If #region and #if are not comments, what are they? #63

Jul 17, 2018

qwertie
Jul 17, 2018
Maintainer

C# is really weird sometimes. @j4m3z0r @jonathanvdc

I was thinking about treating #region/#endregion like statements rather than like comments, so they would be processed by the parser as normal tokens. This is attractive so one of them won't be deleted inadvertently from the output (see #58) and so they can have comments attached to them. The challenge is that normal C# allows bizarre code like this:

if (x >
#region What in tarnation? 
 10) {
  return x;
  #endregion
}

Realistically, the parser cannot handle #region if craziness like this is allowed. There is a completely independent system (AbstractTriviaInjector/StandardTriviaInjector/EcsTriviaInjector) for combining comments with the parser's output, so naturally I handled region as if it were a comment. But I'm thinking maybe no one in practice uses #region like this so maybe it's okay to just parse it like a statement and make the above code illegal.

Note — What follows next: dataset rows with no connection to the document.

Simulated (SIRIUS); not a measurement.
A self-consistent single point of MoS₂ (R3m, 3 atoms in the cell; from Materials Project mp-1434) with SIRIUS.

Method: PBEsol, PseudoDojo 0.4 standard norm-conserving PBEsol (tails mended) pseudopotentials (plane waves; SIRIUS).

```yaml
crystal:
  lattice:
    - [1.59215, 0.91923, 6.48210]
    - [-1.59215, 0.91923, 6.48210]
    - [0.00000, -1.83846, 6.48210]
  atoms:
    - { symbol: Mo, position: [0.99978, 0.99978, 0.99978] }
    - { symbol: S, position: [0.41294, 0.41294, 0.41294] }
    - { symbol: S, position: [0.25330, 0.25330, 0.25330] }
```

Currently #if is supported only on the input side - it gets deleted from the output. If we would like to emit #if to the output side, the same problems would arise with #if/#endif as #region/#endregion. If an #if false/#else/#endif block is stored as two or three trivia nodes (i.e. comment-like attributes), the first could be deleted if the node to which it is attached is deleted, leaving the #endif intact and not deleted, which would cause a C# compiler error.

But #if seems like a more thorny issue than #region because very unlikely to see #region mid-statement, but you do see mid-statement #if sometimes. For example our IListSource interface is defined as

#if !DotNet2 && !DotNet3
public interface IListSource<out T> : IReadOnlyList<T>
#else
public interface IListSource<T> : IReadOnlyList<T>
#endif
{
	...
}

So... hmm. I'm not sure what to do with this.

Jul 17, 2018

j4m3z0r
Jul 17, 2018

Would it be simpler to pass #region and comments straight through without making any attempt to associate them with another node in the tree? So just map them to whatever rawText uses internally, or similar?

For my use-case, I'm totally ok with disallowing #region mid-statement, but I agree that #if is more complex, and users are far more likely to run into limitations there.

I guess more important to me than the exact decision made here is that it be applied consistently: I can live with my #region markers being stripped, as long as they're stripped consistently. The issues I've been struggling with are where some are emitted and others not, leading to mismatched #region #endregion tags. Of course, I'd prefer they were preserved. :)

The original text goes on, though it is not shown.